Ample evidence from micro data suggests that productivity at establishment level is dominated by idiosyncratic factors. The productivity differences across establishments are very large and persistent even with the narrowest definition of industries. There is an attempt to identify sources of frictions that cause such productivity dispersion and negatively affect the average productivity of industries. This dissertation contemplates a non-monotonic relationship between productivity and input size and studies its importance in shaping the relationship between productivity dispersion and the producer size, a fact that is presented along with supportive empirical results. The role of market structure is then elaborated in creating the observed behavior.

The US Census of Manufactures reveals significant productivity dispersion at any employment level. Moreover, this productivity dispersion falls with employment size within most manufacturing industries. This pattern is considerably strong for establishments in industries whose products are primarily locally traded. It will be shown that general approaches such as industry selection and simple statistical aggregation do not explain this pattern convincingly, while sector-specific factors such as market localization can mimic this behavior much more closely.

Based on these results, a market structure model is introduced that uses demand size and market localization as constraining forces to generate a bell-shaped relationship between input size and productivity within a market and for locally traded goods. The non-monotonicity of the relationship is a clear departure from most economic models where input size of plants is monotonically increasing with their productivity in the long-run. Because of the bell-shaped relationship, the proposed model predicts significant long-run productivity dispersion at any level of input size. Also this dispersion decreases with input size, in the same way as is observed in the data.
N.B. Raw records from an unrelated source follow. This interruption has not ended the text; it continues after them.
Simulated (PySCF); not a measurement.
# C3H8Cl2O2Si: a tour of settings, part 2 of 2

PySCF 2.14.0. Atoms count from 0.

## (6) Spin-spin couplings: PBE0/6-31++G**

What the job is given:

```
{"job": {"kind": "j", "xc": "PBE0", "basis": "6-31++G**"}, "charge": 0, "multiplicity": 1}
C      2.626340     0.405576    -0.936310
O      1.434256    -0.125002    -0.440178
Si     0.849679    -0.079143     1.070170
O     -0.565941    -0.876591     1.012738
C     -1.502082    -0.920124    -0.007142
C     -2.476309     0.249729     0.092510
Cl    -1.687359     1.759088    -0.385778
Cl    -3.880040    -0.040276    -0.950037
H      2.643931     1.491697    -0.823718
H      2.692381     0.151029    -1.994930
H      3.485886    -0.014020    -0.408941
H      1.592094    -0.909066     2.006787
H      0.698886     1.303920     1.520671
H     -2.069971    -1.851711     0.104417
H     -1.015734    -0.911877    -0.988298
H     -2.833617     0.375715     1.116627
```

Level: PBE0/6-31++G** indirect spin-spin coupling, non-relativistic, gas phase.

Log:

The model is calibrated and then simulated using data on Ready-Mix Concrete. First, the relationship between productivity and input size in the data is of a similar bell-shaped form. The effect of market size is also shown to be consistent with model predictions. Second, simulated results produce productivity dispersions that fall with input size with almost the same slope as observed in the data. This, in turn, suggests that the difference between simulated and actual productivity dispersions, summarizing the effect of other frictions, is almost uniform across sizes. Finally the robustness of the results is demonstrated through various tests.

Throughout the discussion, a distinction is made between physical and revenue productivities and the theoretical implications of both measures are shown to be qualitatively the same.